Monday, September 8, 2008

Bad Soden, Germany 2.5.05: Thermal Springs and Mad Bikers

Awake in what is the middle of the night here (1-2 A.M.), but supper time at home. Since we haven’t begun yet to make the adjustment on this second day of our trip, we went to bed at 7, full daylight, and I’m awake and hungry. The body is a creature of habit and knows it eats now at home.

We’re in the Taunus Hills outside Frankfurt for Steve to do research on his Wolf family. After we arrived and got settled yesterday at Bad Soden, where we’re staying, we drove to the village John Wolf left for Minnesota in 1869—Oberhöchstadt in the Hochtaunuskreis.

It’s pretty countryside—wooded hills with many walking and biking paths. The villages are thickly clustered, as in the Rheingebiet, one running right into the other, teeming with life on a fine May afternoon and evening. Warmer here than at home—high 70s, where it was low 60s when we left Little Rock. I saw on the weather forecast it’s supposed to be warmer in Frankfurt today than in Rome. And I brought only long-sleeved shirts, expecting it to be cool!

The other thing I notice about these villages is that they don’t seem to have an obvious or easily discernible town center. Maybe it’s in part that so much was destroyed in the war. Much of the architecture is new, that solid bourgeois German suburban architecture, rather undistinguished, but solid, well-built, with a certain attention to details that fit it into the environment.

I saw, for instance, a fountain yesterday in someone’s garden. It seemed to have a coppery sheen about it. It was very simple, like rocks placed in an irregular T on top of one tall rock, something like this ╤. I’m not sure what the material was, really, perhaps some beaten metal. It had ripples on it like stone long washed by running water, or sand as the tide recedes.

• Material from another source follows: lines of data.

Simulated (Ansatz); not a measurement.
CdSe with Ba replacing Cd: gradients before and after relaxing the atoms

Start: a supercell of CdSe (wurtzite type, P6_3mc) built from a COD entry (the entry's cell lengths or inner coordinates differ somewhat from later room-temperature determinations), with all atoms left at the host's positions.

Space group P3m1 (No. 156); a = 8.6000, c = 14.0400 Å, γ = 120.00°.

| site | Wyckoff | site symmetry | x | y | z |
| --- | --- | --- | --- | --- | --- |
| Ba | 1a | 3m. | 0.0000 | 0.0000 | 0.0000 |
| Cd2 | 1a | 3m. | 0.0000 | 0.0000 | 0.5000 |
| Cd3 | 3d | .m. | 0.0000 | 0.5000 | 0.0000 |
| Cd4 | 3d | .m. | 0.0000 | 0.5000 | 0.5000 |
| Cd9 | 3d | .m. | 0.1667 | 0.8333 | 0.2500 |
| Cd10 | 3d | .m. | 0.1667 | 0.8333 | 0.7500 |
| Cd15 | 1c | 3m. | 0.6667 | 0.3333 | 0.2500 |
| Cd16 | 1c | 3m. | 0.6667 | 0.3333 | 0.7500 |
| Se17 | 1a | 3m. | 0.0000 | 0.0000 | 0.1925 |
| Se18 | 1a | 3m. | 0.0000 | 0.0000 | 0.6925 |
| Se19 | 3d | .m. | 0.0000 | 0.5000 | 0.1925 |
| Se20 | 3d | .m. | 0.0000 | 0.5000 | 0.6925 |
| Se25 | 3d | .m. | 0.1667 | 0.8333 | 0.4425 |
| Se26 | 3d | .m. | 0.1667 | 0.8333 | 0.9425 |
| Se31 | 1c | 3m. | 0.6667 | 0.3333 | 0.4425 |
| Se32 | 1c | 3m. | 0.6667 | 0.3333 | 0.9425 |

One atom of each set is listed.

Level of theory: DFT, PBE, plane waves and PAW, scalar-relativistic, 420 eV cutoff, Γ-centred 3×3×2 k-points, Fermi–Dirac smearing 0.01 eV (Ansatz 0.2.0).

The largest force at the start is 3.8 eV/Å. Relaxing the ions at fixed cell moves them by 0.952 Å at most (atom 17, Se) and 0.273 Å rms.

The water ran up the vertical part, along the reset, and then cascaded down. No: that’s too dramatic of a word. It rippled gently up and down.

But my point: this simple, minimalist fountain was perfect for the garden of the house. Like many houses on the outskirts of these towns, it was set in behind a thick green hedge. And like so many others in these resort bedroom communities of Frankfurt, it was on a hillside, deeply shaded.

The situation means that dappled green light plays all day on the little openings each house represents. Whoever conceived the fountain and placed it just there, in front of the house, had a very good feel for what the light would do through much of the day. It picks up the rippling water, the cast of green canopy, and turns it into quiet beauty. The Germans have a feel for that understated way of setting a resort house in just the right spot to point out the natural beauty of its surroundings. Perhaps the Europeans in general do. Perhaps all cultivated people do.

This is a resort area, one dating at least to the period of the grand baden towns so beloved by royals and aristocrats since the 1700s. Bad Homburg, nearby, was a favorite spot of the British royals and the Tsar and his family. Bad Soden is a Kurort, and from the time we arrived, people were traipsing through the little plaza in front of the hotel, which is tucked in a side street near the railway station, to walk into the Kurpark.

As befits an area with so many thermal springs, there are lots of fountains in the towns and villages, some seeming fairly modern. Again, this brings Baden and the Rhine region to mind.

But unlike those areas, it’s definitely not a Weingebiet. We did see some old orchards as we climbed high, but they seemed atypically (for Germans) neglected and overgrown with grass. We also saw signs suggesting Apfelwein is a local speciality.

Crops seem to be wheat just coming up and rape, which, in flower, has a rank, unpleasant scent, like a dog hit by a car decaying on the roadside. We stopped to take pictures of Frankfurt in the distance, at Oberhöchstadt. It shimmers just across a valley, a fold of hills. We snapped the photos to show a rape field at the top of the hill at Oberhöchstadt.

On the whole, though, agriculture doesn’t seem to be the main industry here. I’d say it’s providing weekend getaways for Frankfurters to hike and bike.

Some big event was going on yesterday, a bike race, which made it almost impossible to return to Bad Soden. As we drove, we noticed the roadways lined with cars, especially in the wooded green hilly areas. We thought something must be going on, though it was a fine Sunday May afternoon, and people may have been just hiking and biking in German tribal droves.

But the Wurst stands, the music, police and firemen, suggested more. Sure enough, as we headed back, the road was blocked and we were sent on a detour, only to drive around and around in circles trying to find an unblocked road back. We were hungry, jet-lagged, it was both hilarious (what are the chances?) and maddening.

Back for a quick walk in Bad Soden, a beer and a meal at a Biergarten that a restaurant had set up in the Altstadt. I had an omelet and salad, Steve what was called a Pfälzer vegetable mix—brussell sprouts, carrots, potatoes in hollandaise sauce. We came home and turned on t.v. to watch an Austrian family in the Wachau area harvesting apricots and making delicious-looking Marillenknödeln sprinkled with buttered bread crumbs, cinnamon, and sugar. They also made apricot jam, schnapps, and a liqueur made by macerating the fruit in brandy.

Some interesting architecture here—heavy dark slate roots with mansard slopes and dormers and even some unfinished wood buildings. In the few old areas that have survived in towns, some nice Fachwerk.